So, I casually mentioned a couple of blogs ago that I was trying to lose weight. I did. It has been staying off.
But going on a 'diet' goes against what I truly believe about what what mothers should do, especially mothers of daughters. Especially mothers of daughters, both of whom live in France and are surrounded by ridiculously thin women... and a cosmetic/beauty industry that blow your mind.

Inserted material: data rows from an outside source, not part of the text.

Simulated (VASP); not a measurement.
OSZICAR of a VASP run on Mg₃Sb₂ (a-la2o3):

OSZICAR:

So I figured I couldn't diet, I had to change the way I (we?) eat. I had had inklings of it for years. The book my well-meaning friend bought me called, "The truth about beauty" which espouses, among other things, a healthy diet and kicking artificial sweetners. I can't go into all the details about all of what I read, researched and then came up with in terms of changing how we eat. Suffice to say there was some carbohydrate rationing, followed by their reintegration in only healthy forms (low GI...), there was an interest in integrating loads of healthy vegetables, there is now food combining alive and well in our house, a "Vita Mix" has taken up residence in the kitchen to provide a 'healthy alternative to ice cream'... and much more. All of it has made me feel loads better, have more energy, and yes, lose weight.
But it has also made me confront so many paradoxes. I already blogged about giving up aspartame, but it didn't end there. Diet Dr Pepper hasn't passed my lips since early May, when I gave it up. But I didn't give up sweet things. Before refining my diet by getting rid of refined sugar, I attempted some alternative to aspartame ("Splenda") but found out almost immediately it was just as bad (not well tested, not particularly safe...). I had read about Stevia, an alternative that is and herbally-based supplement. And I found some powdered stevia plant in France (miracle of miracles). And it tasted great in my green ice tea. But then I started looking into it. And that is where I felt like Alice through the looking glass.
Aspartame is considered 'safe' yet the American FDA has numerous reports of its questionable nature. It isn't considered unsafe during pregnancy, but words are measured about its use in some camps. Stevia isn't considered 'safe', and loads of sites tell you about its safety or lack therof. Some sites ponder the political climate and how Monsanto (manufacturer of aspartame as "Nutra Sweet") might be behind this. And there is no data about whether Stevia is safe in pregnancy.
(I am not pregnant, but having been pregnant several times, I do consider now what I put into my body, and if a pregnant woman shouldn't eat it, I often wonder if anyone should. So that is a bell-weather for me.)
But then one fact emerges, and re-emerges, that the Japanese have used Stevia for over 30 years in loads of things, and no serious disadvantages have been noted. Is this for real? Am I hearing right? Yes, one major nation uses Stevia to replace sugar (a group of people, btw, who are known for their excellent health...) but it isn't considered 'safe' in the USA? Or in many countries in Europe for that matter. It can be bought as a 'food supplement', but because it is considered a bit 'fringe' we don't know the safety of it.
And then the real kicker is that Cargill and Coca-Cola have just teamed up to manufacture their own Stevia-based sweetner (Truvia), and it had a big kick-off in NYC last month. So, was the waiting on Stevia to make it possible for the big industries to jump in while there was time?
And yet, loads of people say don't take Stevia during pregnancy, but not Nutra Sweet, yet all information points to the fact that Stevia might be safer than Nutra Sweet, but no one would dare come out and say that. So, what is a girl to do? Eat the 'safe' aspartame, or dare to have the "unsafe" but patently safer Stevia?